Bedlay Castle is a former defensive castle, dating from the late 16th and 17th centuries. It is located between Chryston and Moodiesburn in North Lanarkshire, Scotland. The castle is just off the A80 road, around 8 miles to the north-east of Glasgow, at NS692700.

The lands of Bedlay or Ballayn were the possession of the Bishops of Glasgow. The grant of land to the diocese was confirmed by David I and again by William I in 1180. Bishop Cameron is reported to have had a castle or house on this site.

In 1580, James Boyd of Trochrig, then the titular Protestant Archbishop of Glasgow, granted the lands to his kinsman, Robert Boyd, 4th Lord Boyd of Kilmarnock. He built the original Bedlay Castle soon after, on the end of a volcanic crag above the Bothlyn Burn. The Boyds held the castle until 1642, when James, 9th Lord Boyd sold it to the advocate James Roberton, grandson of John Roberton, 9th Laird of Earnock, later Lord Bedlay. The Robertons extended the castle, and held the property until 1786. Since then the castle has been owned by a number of people, including the Campbells of Petershill, who built a family mausoleum in the grounds. Bedlay is still privately owned and occupied as a house.

As of May 2007, Bedlay Castle is up for sale.

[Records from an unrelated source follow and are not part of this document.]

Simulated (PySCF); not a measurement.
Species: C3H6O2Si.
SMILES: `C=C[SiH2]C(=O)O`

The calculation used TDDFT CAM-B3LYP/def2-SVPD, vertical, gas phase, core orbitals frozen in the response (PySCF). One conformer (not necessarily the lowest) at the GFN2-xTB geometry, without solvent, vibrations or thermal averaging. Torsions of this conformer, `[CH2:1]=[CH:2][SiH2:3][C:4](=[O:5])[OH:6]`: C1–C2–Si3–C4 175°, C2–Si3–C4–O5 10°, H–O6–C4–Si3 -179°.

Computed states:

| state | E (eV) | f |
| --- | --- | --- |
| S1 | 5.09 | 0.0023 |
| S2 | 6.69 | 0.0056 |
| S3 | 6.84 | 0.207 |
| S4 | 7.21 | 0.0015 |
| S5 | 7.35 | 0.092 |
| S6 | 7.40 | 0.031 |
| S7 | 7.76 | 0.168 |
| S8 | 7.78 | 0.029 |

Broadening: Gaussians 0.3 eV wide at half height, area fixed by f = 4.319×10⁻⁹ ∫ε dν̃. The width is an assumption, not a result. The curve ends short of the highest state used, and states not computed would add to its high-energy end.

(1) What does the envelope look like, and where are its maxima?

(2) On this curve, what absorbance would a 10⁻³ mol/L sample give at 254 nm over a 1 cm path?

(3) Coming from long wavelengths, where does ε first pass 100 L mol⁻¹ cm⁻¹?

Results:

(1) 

Bedlay Castle stands on a natural defensive point, protected on three sides by watercourses, with the approach from the south. The original castle, built soon after 1580, was a simple tower house of two storeys and an attic. The tower house was around 13 by 7.5 metres, and had a square stair tower protruding from the north-east corner. At the ground floor were two vaulted cellars, with a hall above. The stair tower was later modified by the addition of an extra storey, reached by a spiral stair corbelled out from the join of the stair tower and the main block.